Saturday, March 31, 2012

And I have to remind myself.

I have to remind myself its okay to feel.

Emotions are normal. however mine may sway to extreme ups and downs, they are the normal for me.

I feel like screaming, i feel like laughing, i feel like crying. all the the same time. and thats just a brief over veiw.

the general feeling is despair. and for no reason.

I have no reason to feel on the negative side of things. I would rather have this than a pill induced version of a happy emotion. Rather this than a fog of days running together.

So I just have to keep telling myself that its okay to feel.

I am okay.

-S


Wednesday, March 28, 2012

Oh Wake Me Up With Some Mornin' Glory

Oh crue. How I love you <3 \m/ Rock on!

Anyways.

I just wanted to say that I've come a long way. Read Nikki Sixx's book (The Heroin Diaries ) Its a must read.

Lots of self realization came out of that book, not that I've ever used heroin, I haven't and don't plan on it, ever, but there is still lots to relate to at the end of the day. Plus I <3 Nikki Sixx, so I would never pass up the chance to read his book.

Good on ya Nikki, I wish I had the balls to tell my story as real & raw as you have.

Lost the point to this.

Just felt like writing.

Maybe tomorrow I'll be a bit more gathered & prepared to write some shit.

Much loves!

xoxo

-S

Tuesday, March 13, 2012

Started for me & went elsewhere.

Well hello.

Once again its been ages since I've written, and once again, oh my, how things have changed!

It has 10 months since I've posted last. My how time flies! It is also nearing the 11 month mark for Chev & I. And what I wrote almost a year ago still stands true to this day. I am the happiest woman because when Chev puts his arm around me, I feel. Those words ring true to this very moment in time.

I admire him, and cherish him and adore him.

But now, for whats new?

I've changed jobs, I've gone from managing a gas station/liquor store to being an assistant manager at a Seven Eleven. But hey, its same pay, PLUS benefits at the new job.

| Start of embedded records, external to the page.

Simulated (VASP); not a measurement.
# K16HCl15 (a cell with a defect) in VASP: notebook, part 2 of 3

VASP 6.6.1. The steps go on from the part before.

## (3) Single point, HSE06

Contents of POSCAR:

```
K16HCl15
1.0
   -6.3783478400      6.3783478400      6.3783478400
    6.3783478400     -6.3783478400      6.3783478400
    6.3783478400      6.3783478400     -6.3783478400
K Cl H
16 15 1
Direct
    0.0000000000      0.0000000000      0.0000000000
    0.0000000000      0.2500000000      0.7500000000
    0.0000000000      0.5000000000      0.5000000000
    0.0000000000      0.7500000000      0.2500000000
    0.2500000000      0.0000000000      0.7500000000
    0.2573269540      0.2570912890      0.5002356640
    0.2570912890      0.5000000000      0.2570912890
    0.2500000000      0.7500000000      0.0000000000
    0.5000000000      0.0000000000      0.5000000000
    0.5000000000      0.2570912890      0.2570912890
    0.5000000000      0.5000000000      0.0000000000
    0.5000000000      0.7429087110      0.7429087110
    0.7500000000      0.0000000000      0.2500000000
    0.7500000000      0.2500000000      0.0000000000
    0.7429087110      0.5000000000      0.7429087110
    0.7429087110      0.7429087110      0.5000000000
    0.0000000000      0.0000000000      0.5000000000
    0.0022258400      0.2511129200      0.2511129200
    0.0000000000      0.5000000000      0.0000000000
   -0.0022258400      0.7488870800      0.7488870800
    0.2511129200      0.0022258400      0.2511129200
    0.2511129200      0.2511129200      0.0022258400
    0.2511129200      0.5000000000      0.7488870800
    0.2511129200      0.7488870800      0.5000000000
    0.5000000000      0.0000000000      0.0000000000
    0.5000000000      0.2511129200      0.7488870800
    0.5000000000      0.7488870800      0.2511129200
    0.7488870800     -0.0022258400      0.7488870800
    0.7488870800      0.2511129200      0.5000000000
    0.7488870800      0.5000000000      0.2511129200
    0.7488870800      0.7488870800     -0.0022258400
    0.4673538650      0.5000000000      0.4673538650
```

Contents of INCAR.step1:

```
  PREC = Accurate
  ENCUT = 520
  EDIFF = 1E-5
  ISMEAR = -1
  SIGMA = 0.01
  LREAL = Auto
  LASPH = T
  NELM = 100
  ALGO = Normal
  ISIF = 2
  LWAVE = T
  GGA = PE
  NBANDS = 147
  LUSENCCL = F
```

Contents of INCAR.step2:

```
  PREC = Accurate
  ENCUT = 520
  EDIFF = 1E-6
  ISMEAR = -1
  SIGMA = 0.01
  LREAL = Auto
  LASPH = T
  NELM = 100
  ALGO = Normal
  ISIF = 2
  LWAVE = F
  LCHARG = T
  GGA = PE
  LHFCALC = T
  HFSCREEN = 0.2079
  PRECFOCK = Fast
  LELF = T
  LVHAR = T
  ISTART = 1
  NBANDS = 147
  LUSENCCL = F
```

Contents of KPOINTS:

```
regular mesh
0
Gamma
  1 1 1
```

Once again I've faced adversity over my age and all the ensuing drama, but that happens, and as with every problem, it has its solutions. I've learned over the many moons just to take things day by day.

- - -

I've started tattooing. Not for everyone and their dogs, but for me. I wanted to do it for me, so I am. I have a great love & respect for the industry & culture of tattoos and artwork. I have a great respect for the artists out there. But As I said, I'm doing this for me.

I got my gear & my inks & all my other instruments for myself, so I can put my own artwork on myself.

I do not apologize if that makes me a "scratcher".

I have been offered a sort of apprenticeship, go in learn about techniques etc etc. & I do go and do that when I'm not working 5-6 days a week or taking care of my family. Its not that I'm not serious or lacking respect or any other such things for the industry & culture, its just that I do have bills that need to be paid & a family to worry about.

A few family members & friends have approached me for tattoos, & the first thing I do is explain to them that I am NOT a professional tattoo artist & their artwork may not turn out completely the way they want it, once they fully understand that risk, should they choose to continue, then we talk about art-work. what they want, what I can and can't do (yet), comfort zones, placement, etc. If I feel that I can not meet their needs, there are professional artists that I direct them to. I have no problem saying "no, you should go see ______"

Like I said, the only reason I got my things were for me, its just happened to go else where.

And for all you nay-sayers out there. Everyone starts some where, you ass-hat.

I'm sure that when you first started out, when the itch first kicked in, when you realized your dream & what you wanted, it started out on yourself and friends and family as well.

Not for all, but for a majority of you it did. So suck it up bastards, because I'm not sorry & I'm not going away.

If I want to put my artwork on myself, then that is my personal business, and like I said, if someone close to me comes to me and expresses interest in my work, then so be it, but if I feel that I can't meet their needs, I send them else where.

Fuck off if you've got something negative to say, you haven't seen my artwork, you haven't see my tattoos, I'm not on here bragging I'm just saying I'm sick of all the negativity & all the backwards elitist-ism going on.

Don't bother to post nasty things in reply, I wont respond to them, I have better things to do than argue online with people.

- - -

Anyways, I'll try to post more frequently...

I should post more frequently, but my time is rather full up these days.

Well, catch ya on the next go round!